About a year ago, I was handed a challenge: create a live video to post on social media every day for 15 days.
I hated the idea.
I’m an introvert and prefer one-on-one conversations and small interactive groups. What I don’t love is sharing before an audience that I can’t see. But I couldn’t resist the chance to stretch myself.
I chose to share a tip every day on how to create more time. Every day I added the caveat that we can’t actually create more time. Instead, we can become more aware of how we’re spending our time and more intentional about spending it on what is most important to us.
Rather than share links to all 15 video clips, I’ll summarize my ideas here:
- Try the Pomodoro technique for greater focus.
- Strive for mastery or good enough rather than perfect.
- Be more strategic with how you spend your energy (i.e., don’t only focus on how you spend your time each day).
- Take a break—you’ll be more efficient. Just 30 seconds makes a difference.
- Try a bullet journal to track the daily activities that are most important to your wellbeing and goals.

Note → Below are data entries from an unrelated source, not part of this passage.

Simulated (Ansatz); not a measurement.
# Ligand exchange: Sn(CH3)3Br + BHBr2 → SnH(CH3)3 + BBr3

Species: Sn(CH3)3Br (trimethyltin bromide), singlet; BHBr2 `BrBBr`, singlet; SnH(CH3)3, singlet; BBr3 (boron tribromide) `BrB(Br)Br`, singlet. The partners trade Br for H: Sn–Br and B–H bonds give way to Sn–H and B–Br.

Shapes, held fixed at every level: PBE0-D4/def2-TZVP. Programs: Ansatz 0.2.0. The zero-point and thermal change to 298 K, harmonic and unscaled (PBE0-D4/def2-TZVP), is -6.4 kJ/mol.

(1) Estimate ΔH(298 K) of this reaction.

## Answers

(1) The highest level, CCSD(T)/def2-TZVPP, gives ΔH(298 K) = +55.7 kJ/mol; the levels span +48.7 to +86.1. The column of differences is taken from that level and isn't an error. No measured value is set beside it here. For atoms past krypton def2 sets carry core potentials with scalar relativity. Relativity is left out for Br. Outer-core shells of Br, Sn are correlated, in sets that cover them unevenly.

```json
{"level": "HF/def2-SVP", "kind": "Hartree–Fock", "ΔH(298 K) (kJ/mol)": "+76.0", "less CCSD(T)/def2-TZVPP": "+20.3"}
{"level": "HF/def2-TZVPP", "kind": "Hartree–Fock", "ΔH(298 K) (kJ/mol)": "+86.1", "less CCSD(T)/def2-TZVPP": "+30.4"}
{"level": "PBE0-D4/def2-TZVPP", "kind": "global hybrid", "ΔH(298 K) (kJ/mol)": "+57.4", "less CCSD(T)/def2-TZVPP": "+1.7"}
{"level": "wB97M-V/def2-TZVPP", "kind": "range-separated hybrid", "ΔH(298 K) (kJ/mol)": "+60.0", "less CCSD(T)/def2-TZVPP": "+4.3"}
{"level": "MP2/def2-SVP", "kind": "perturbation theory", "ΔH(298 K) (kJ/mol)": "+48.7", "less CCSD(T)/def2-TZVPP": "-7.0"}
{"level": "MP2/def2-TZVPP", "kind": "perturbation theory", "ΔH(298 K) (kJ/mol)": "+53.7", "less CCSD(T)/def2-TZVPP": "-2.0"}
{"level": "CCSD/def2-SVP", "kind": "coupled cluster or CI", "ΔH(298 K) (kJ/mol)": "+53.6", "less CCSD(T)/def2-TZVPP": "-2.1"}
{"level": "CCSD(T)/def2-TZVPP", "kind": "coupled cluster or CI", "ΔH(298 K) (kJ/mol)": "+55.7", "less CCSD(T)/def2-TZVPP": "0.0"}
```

- Try a mini mindfulness practice. Drop me a line for some ideas.
- Ditch tasks. If you were to accept that you can’t do it all, what might you let go of? How about that voluntary committee position?
- Just say no. Learn how.
- Take your work email off your phone. Communicate how to contact you in a real emergency then excise it. It is possible.
- Hire the help you need at home. Spend that time on yourself and your family.
- Get more sleep. Try for just 20 minutes more each night.
- Give yourself the gift of being in the present, keeping your brain where your feet are. See what happens.
- Put those big rocks in the jar first. Ping me if this makes no sense.
- Eat the frog first. Ditto.
- Address that self-doubt and indecision. I can guarantee they are holding you back and using up valuable time and head space.
There’s the fab fifteen.
Is there one item that intrigues you? One that calls out and makes you curious about giving it a try? I encourage you to do a small experiment and see what happens. Then share the results with me. I’d love to hear!